January 1st. The first day of a new year. My first official act of 2022 was to look at an enormous bug on the kitchen floor, cast about wildly in my brain for a solution, and then turn off the kitchen light and walk away.
I’ll deal with that later.
I have some ambivalence about end-of-year roundups that lean solely on stats. Invariably the posts I care the most about don’t end up with the most clicks. That’s why I deliberately made a list of the issues I cared most about (and wrote the most about) when this day rolled around last year. Not the pieces with the most hits.
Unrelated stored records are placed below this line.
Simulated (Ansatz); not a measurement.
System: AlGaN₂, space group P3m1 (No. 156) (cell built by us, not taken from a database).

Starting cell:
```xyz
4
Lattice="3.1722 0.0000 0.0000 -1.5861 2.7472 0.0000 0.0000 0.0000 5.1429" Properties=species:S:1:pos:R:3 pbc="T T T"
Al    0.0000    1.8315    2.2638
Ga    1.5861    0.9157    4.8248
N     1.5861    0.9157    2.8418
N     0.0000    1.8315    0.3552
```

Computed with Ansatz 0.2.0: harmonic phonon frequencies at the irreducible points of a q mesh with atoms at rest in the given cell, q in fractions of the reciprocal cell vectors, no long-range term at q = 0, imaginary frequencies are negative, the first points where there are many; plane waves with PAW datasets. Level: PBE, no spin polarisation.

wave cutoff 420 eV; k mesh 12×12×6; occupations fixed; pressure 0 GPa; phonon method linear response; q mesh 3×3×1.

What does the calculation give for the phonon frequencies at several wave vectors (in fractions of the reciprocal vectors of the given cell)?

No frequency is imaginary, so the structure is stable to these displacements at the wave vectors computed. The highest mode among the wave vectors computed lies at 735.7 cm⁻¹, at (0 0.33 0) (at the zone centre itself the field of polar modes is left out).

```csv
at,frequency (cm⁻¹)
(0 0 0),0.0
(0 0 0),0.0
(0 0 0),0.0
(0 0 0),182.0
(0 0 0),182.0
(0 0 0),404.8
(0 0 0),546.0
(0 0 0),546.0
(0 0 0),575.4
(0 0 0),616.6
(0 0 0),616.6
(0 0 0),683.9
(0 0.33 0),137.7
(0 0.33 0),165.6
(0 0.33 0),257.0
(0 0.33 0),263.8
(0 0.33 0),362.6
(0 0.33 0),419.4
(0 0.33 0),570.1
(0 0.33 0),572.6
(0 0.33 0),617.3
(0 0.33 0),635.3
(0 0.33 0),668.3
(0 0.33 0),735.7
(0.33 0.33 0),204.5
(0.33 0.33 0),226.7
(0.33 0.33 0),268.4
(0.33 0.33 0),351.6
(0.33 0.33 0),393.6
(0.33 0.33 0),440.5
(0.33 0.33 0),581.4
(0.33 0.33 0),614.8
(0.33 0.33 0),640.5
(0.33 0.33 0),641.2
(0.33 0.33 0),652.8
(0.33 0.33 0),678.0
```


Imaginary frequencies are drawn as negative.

In 2021, the piece I probably cared the most about and that also had wide readership was one that I would rather not have written. It was a remembrance of Michael McCall, written on the occasion of his untimely passing.
I wish that imagination and joy were as contagious as what we’ve been enduring the last few years.
As far as contemplating a new year is concerned, I discovered exactly what I wanted to say in a post I wrote on Inauguration Day, 2021:
We must have the capacity to want good for others as well as ourselves. We need leaders who put that goodness into policy decisions. We need laws that establish a commitment to basic human decency and caring as key components of how our country works. National or local, the goal must be the same.
Most of all, we need to challenge at every turn the notion that goodness is scarce and must be hoarded to assure its proper use. It is, in fact, that very notion which limits and chokes goodness down to nothing but a commodity to be bought and sold. The last four years are proof of that. It is ugly and it has been deeply damaging to our country.
Goodness matters: without it the world crumbles. Believe it. Act on it. Share generously. Nothing you do today and in all the days going forward will have more impact on the world around you.
May this day be safe, and joyful, and a truly good beginning for us all.
I think that says it all. Let there be health, and joy, and let goodness be shared freely.
Happy New Year.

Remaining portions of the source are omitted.